Dr Alexander Juschus, CEO of the Association of Stewardship Professionals, outlines the importance of filling the stewardship skills gap to drive sustainable outcomes.
While its roots may be longer, stewardship is synonymous today with sustainable investing. But the activity is still an emerging discipline and, particularly around ESG-related themes, relatively loosely defined. There is also growing demand for education for stewardship professionals, with asset owners and managers looking to develop their in-house stewardship programmes to actively engage with investee firms to drive sustainable outcomes and long-term returns on investment.
To address these issues and meet market demand, the Association of Stewardship Professionals (StePs) was conceived as a member-driven, not-for-profit organisation dedicated to the advancement of the investment stewardship profession. At the heart of the organisation is its Certified Stewardship Professional (CSP) accreditation, which is set to launch on 30 November.
“The intention of the CSP accreditation is not to offer a diploma solely for participation in a course, but rather to administer a proper test to ensure that individuals have truly learned and understood the material,” Dr Alexander Juschus, CEO of the Association of Stewardship Professionals, tells ESG Investor, adding that testing will be conducted by an independent organisation.
The CSP curriculum will be divided into five pillars: stewardship fundamentals, stewardship tools, skills and techniques, stewardship and ESG: themes, assets and outcomes, reporting, assessment and transparency, and country-specific modules. In total, the course will take roughly three to four months to complete, with approximately 66 hours of courses, including live sessions and case studies.
“The first pillar covers the fundamentals that everyone needs to know, the second pillar takes a more practical approach, focusing on tools, skills, and techniques, including engagement and proxy voting meetings,” he said.
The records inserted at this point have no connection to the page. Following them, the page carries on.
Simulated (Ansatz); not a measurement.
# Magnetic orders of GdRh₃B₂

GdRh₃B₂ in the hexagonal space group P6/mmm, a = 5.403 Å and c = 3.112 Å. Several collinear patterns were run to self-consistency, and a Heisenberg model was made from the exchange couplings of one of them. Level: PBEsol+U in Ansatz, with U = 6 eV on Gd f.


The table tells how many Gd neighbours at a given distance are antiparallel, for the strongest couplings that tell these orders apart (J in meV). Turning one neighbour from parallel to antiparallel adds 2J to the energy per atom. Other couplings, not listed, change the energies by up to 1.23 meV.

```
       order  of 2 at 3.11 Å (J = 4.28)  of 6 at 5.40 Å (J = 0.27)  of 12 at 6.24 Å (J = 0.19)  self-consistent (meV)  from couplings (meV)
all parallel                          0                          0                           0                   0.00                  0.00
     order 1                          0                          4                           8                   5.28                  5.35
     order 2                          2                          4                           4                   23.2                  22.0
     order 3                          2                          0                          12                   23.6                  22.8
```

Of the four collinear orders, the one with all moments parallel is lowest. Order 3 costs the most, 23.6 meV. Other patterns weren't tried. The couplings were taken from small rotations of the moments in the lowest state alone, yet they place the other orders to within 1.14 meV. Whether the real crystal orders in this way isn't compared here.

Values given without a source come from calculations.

“The third pillar deals with how to develop stewardship guidelines and implement them, with the fourth pillar focusing on financial and non-financial reporting and how to report that information to stakeholders, as well as covering practical issues such as greenwashing. Finally, the fifth pillar is country-specific, dealing with issues unique to different countries.”
Filling the knowledge gap
Prior to establishing StePs, Juschus had worked with proxy advisors, including International Shareholder Services (ISS) and Glass Lewis for around 18 years. He notes that these organisations would occasionally hire employees to help carry out analysis and relevant research ahead of the upcoming AGM season, adding that limited experience was not necessarily a barrier.
“Often enough, we were happy if they knew what a share or a general meeting was,” he said. “From that limited knowledge base, we then had to take them to a position where they could write a complete governance analysis paper.”
To make matters worse, after investing significant time and resource in training up these employees, other organisations would frequently poach staff members due to ESG-related skills shortages creating a fiercely competitive talent market.
According to Juschus, many organisations may wait over a year to find suitable candidate with relevant stewardship and ESG-related knowledge, crystalising in his mind the need for a more rationalised approach to relevant training and development.
In response, StePs conducted a survey to determine if there was a market for stewardship, reaching out to around 100 institutional investors, including Sweden’s public pensions fund AP1, European asset manager Legal General Investment Management, and US-based PGIM among others.
“Over 80% of those who responded said there was a necessity for such an association, with many respondents saying they would be willing to send team members to attend the accreditation programme,” he said. “This feedback was sufficient for us to conclude that there was indeed a market.”
Juschus says that the level of stewardship expertise is limited in some jurisdictions, citing Germany and Belgium, where there is not significant pressure from pension funds to use good stewardship practices or proxy voting guidelines.
In Germany, the DVFA Stewardship Guidelines provide asset managers with guidance on how stewardship should be understood and implemented, but these are not binding. The Belgian Corporate Governance Code provides guidelines and recommendations for listed companies and their institutional investors to promote good governance practices, including stewardship responsibilities. It covers various topics such as the composition of the board of directors, risk management, remuneration, and shareholder rights. However, it is also not legally binding, with companies expected to comply with its provisions or explain their non-compliance in their annual reports.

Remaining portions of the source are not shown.